A Life Made by Hand, The Story of Ruth Asawa, written and illustrated by Andrea D’Aquino.
I am extremely grateful for the recent publication of several non-fiction books about artists. Especially those books which highlight the work of lesser known visionaries, yet artists’ whose work has contributed and influenced the Art-world in significant and meaningful ways. Better yet— I am excited to see such attention paid to women and marginalized artists.
This beautifully illustrated picture book introduces us to the Japanese-American artist Ruth Asawa (1926-2013). Ruth was always fascinated by nature and she enjoyed creating shapes from found objects on the farm she grew up on in California.
Andrea D’Aquino playfully combines various printing techniques and collage which mimic Ruth Asawa’s combinations of mixed media in her sculpture.

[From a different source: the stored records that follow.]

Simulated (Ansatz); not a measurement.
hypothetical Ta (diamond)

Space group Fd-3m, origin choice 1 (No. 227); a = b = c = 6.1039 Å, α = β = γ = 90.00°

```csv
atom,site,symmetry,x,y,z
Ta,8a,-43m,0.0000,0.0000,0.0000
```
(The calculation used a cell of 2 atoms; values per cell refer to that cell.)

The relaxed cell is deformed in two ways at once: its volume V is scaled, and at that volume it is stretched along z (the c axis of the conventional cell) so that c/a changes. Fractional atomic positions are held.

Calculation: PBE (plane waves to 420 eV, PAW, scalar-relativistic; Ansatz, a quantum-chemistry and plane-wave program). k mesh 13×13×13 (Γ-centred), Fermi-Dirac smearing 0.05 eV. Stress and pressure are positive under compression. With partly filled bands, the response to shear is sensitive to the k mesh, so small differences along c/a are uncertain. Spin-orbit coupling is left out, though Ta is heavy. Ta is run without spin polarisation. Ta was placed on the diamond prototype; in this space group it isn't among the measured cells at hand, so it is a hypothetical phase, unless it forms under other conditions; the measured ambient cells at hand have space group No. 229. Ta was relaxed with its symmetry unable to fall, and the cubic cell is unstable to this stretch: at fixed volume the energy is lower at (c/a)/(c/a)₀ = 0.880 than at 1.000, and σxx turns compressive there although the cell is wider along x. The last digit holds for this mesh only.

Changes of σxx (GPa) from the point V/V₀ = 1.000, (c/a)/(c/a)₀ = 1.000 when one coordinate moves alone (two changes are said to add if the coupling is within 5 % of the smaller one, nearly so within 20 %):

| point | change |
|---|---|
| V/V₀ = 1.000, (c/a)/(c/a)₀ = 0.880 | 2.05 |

The story follows Ruth to her time at Black Mountain College where she was inspired and influenced by many well-known contemporary artists.
We also learn that Ruth was taught to weave from a craftsperson in Mexico and mastering this skill enabled her to create her massive and awe-inspiring woven wire sculptures.
I’ve been trying to feature picture books by artists who haven’t received the name recognition of their peers. It’s so important that young readers are inspired by learning more about the creative process and what fuel’s an artist’s passion to create works of art.
The back of the book contains information about Ruth Asawa’s internment at a Japanese detainment center during the war. It is noted, however, that this part of Ruth’s life did not overshadow the creation of her art.
The back-matter of the book also offers a step by step tutorial for making your own dragonfly sculpture out of paper.
A Life Made by Hand is a book that I wish that I had to read when I was young. Luckily, I’m able to enjoy them now, and I hope that young creatives are inspired to pursue and express their unique artistic gifts.